ArtReview: Ming Smith’s Radical Intuition

Jenny Wu, ArtReview, February 20, 2023

A new show of photographs at MoMA, New York walks the line between humour and restraint. 

 

Clouds roll across a sky besieged by bands of light and shadow in a photo hanging in the back corner of the single-room gallery. The intimately scaled black-and-white print by Ming Smith, one of 52 on display as part of the museum’s Projects strand, seduces with a sense of depth and motion. Its title, James Baldwin in Setting Sun over Harlem, New York (1979), alludes to one of the many artistic luminaries Smith has photographed over her 50-year career, which began in the Kamoinge Workshop during the Black Arts Movement, and which has received renewed interest in the current decade. Look closely and Baldwin’s round eyes and three-quarter profile emerge from the overcast, not once but eight times. The uncanny effect of this multiple exposure is strange enough to make you laugh out loud.

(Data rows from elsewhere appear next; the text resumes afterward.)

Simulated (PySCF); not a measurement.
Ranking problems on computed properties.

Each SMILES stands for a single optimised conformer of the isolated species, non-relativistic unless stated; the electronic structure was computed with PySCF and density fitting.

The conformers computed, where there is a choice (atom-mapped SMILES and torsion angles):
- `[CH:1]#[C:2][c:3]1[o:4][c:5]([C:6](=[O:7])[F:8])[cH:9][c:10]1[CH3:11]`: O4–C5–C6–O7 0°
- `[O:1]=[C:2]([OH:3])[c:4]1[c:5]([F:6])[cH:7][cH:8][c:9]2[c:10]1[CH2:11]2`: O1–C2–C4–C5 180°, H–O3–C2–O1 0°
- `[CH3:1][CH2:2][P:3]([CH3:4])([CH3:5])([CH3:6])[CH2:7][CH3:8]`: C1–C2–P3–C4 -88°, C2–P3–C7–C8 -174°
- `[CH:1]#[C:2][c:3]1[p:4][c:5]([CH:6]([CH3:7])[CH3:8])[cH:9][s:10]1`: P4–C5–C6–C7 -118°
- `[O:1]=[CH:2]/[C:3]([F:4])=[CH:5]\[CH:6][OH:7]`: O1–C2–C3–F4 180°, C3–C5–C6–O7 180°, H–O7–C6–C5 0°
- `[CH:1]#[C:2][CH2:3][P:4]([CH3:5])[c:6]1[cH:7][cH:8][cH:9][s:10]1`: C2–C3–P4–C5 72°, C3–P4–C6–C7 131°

Womb, 1992, gelatin silver print, 40.6 × 50.8 cm. Courtesy of the artist

Smith’s work walks the line between humour and restraint. She often shoots in low lighting, merging the conventions of abstract and documentary photography to create blurry, layered subjects, which in turn tell us something about herself. Woman in Kitchen (1991) shows the interior of a diner kitchen, with a serving hatch that looks out onto the coffee bar, where a woman stands smoking a cigarette. The woman in the kitchen is Smith with her camera. Even within this straight shot is a sense of doubling between figure and figurer, with the latter being the focus. Again, in Womb (1992), Smith’s then-husband, David Murray, and their son strike fighting poses in front of the Pyramid of Giza. What appear at first to be traces of their hand gestures captured with a long exposure turn out to be the folds of Smith’s white headscarf and sleeve – a self-portrait superimposed on the scene.

The Window Overlooking Wheatland Street Was My First Dreaming Place, 1979, UV print on dibond, 101.6 × 152.4 cm. Courtesy of the artist

Smith has, in interviews, referred to herself as a shy person – a loner – especially when she was starting out as a photographer, splitting her time between modelling jobs – how she supported herself – and fiery critiques at the Kamoinge Workshop with the likes of Anthony Barboza and Louis Draper. But her images are not exactly shy. They exhibit radical intuition, an assertion of personal preference. Even in her subtlest prints, the artist insinuates her world-shaping presence.